If you’re in the market for a subcompact car, your choices are slim. With the segment declining rapidly due to the crossover boom, there aren’t many to choose from. The 2021 Kia Rio is one of the last entrants alongside the Hyundai Accent, Nissan Versa, Mitsubishi Mirage, and the soon-to-de-discontinued Chevrolet Spark. Those looking for a hatchback will see their choices dwindle further down to two as the Spark exits after the 2022 model year. The Rio has long been a stand-out because of how well it balances content and affordability. Is that still the case? Let’s take a closer look.
The 2021 model year is a refresh for the Kia Rio, which gives it subtle design tweaks like a revised grille. You also lose the fog lights, which were available on the upper trims for the last few model years. Kia’s new port-injected 1.6-liter four-cylinder carries over unchanged with 120 hp and 112 lb-ft of torque. A CVT remains your only transmission option while EPA fuel economy ratings are excellent at 33/41/36 mpg city/highway/combined. Inside, you get a new 8.0-inch touchscreen with wireless Apple CarPlay and Android Auto on all models. Additional convenience features like keyless entry/start, automatic climate control, and LED headlights are now available on the S trim. Furthermore, the S Technology package now includes lane-keeping assist, pedestrian detection, steering assist, and driver attention alert, in addition to forward collision warning and front automatic emergency braking. As a result, the value proposition on the Rio has gotten stronger thanks to the additional tech and convenience features that Kia made available.
When it comes to design, the Kia Rio veers on the conservative side. Think more along the lines of a shrunken Volkswagen Golf instead of the extroverted styling you find in sister brand Hyundai’s car lineup. The upright greenhouse gives the Rio a more conventional two-box look, giving it plenty of usable space a good visibility out every direction. Of the two body styles, the hatchback is the most attractive one because it has best proportions. Although it’s longer, the sedan’s trunk looks like it got tacked on to the upright greenhouse at the last minute, giving the car an awkward side profile that dates it significantly.

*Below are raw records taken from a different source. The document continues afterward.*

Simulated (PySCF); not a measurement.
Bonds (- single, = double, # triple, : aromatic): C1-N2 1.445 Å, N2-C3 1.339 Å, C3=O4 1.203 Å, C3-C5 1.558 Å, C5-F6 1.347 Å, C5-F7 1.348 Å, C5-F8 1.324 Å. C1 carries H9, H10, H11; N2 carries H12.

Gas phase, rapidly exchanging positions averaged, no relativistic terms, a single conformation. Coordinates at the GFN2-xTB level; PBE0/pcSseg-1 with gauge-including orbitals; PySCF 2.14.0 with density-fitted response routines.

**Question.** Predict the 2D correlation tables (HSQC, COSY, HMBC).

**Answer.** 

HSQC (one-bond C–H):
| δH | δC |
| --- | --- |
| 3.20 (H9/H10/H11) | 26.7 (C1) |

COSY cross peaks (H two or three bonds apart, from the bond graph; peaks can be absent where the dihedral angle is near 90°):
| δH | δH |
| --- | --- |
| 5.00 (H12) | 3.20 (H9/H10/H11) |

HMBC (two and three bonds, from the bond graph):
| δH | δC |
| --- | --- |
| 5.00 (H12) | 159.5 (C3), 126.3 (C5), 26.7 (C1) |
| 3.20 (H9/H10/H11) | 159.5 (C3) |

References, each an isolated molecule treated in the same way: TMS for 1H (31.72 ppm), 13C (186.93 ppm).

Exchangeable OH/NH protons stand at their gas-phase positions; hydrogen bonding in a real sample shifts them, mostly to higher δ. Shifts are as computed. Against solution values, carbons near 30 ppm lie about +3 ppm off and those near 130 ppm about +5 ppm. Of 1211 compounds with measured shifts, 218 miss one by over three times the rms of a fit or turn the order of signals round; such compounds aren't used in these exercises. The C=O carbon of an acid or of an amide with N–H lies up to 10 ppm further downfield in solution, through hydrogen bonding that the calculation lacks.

Kia doesn’t just give you content by piling on the features. The Rio drives quite nicely and makes you realize the standard transportation doesn’t need to feel like a penalty box. Like its larger siblings, the Rio benefits from great suspension calibration; it’s zippy and feels right at home getting tossed around on a winding road. Even with the narrow 185/65/R15 tires, it carves through turns gleefully. The tires are one of its weaknesses because they can’t handle everything the chassis can. A slightly wider tire could easily solve that without affecting the car’s fuel economy. One benefit of the skinny tires is in noise levels because they don’t make significant amounts of roar even over poorly maintained surfaces. The thick sidewall keeps the Rio’s ride on the compliant side; together with the suspension, it does a great job isolating the cabin, especially by subcompact car standards.
Obviously, with only 120 hp and 112 lb-ft of torque, the Rio isn’t quick. However, since it weighs only 2,738 pounds, it feels adequately powered. Credit the CVT for getting the most out of the engine’s limited output. The best part? Hyundai and Kia’s CVT is snappy and feels natural. There’s no rubber band effect and it quickly does what you want when you put your foot down. In Sport mode, the powertrain responds even quicker, immediately bringing the engine to its sweet spot and enabling the car to get out of its own way promptly.
For its size, the Rio is surprisingly roomy. Four average-sized adults can fit in the car comfortably but five would be a pinch because of the car’s narrowness. The cargo area is generous but you don’t get a flat floor when you drop the 60/40 split-folding rear seatbacks. If you’re looking for more cargo capacity, consider moving up to a compact hatchback or a subcompact crossover that veers on the larger end of the spectrum. As expected of a vehicle that starts under $20,000 the Rio has a lot of hard plastic in the cabin. Kia, however, did a nice job making sure everything you touch still feels nice. The door-mounted armrests, however, could use padding because they’re quite hard.
Our test car was a 2021 Kia Rio S hatchback, which is the one to get if you ask us. The sedan is less expensive because it’s also available in the LX grade but it’s also less versatile and longer by 13 inches (the Rio hatch is 160 inches long). With an as-tested price of $19,205, this car is a steal. Although it lacks all the other driver assists you’d find in a Nissan Versa and it doesn’t have some of the creature comforts found in the Hyundai Accent like a telescopic steering wheel, heated front seats, and the hands-free smart trunk, the Rio fights back with better road manners and practicality. No, you can’t load it up to the brim like you can some of its competitors but in return, you get a subcompact car that’s better polished and more satisfying to own and drive because of the extra attention paid to chassis and powertrain refinement. Kia proves once again that it knows how to give you a strong value proposition. It’s not just about the features the car comes with anymore, it’s about the whole package: the driving experience, practicality, price, all of it.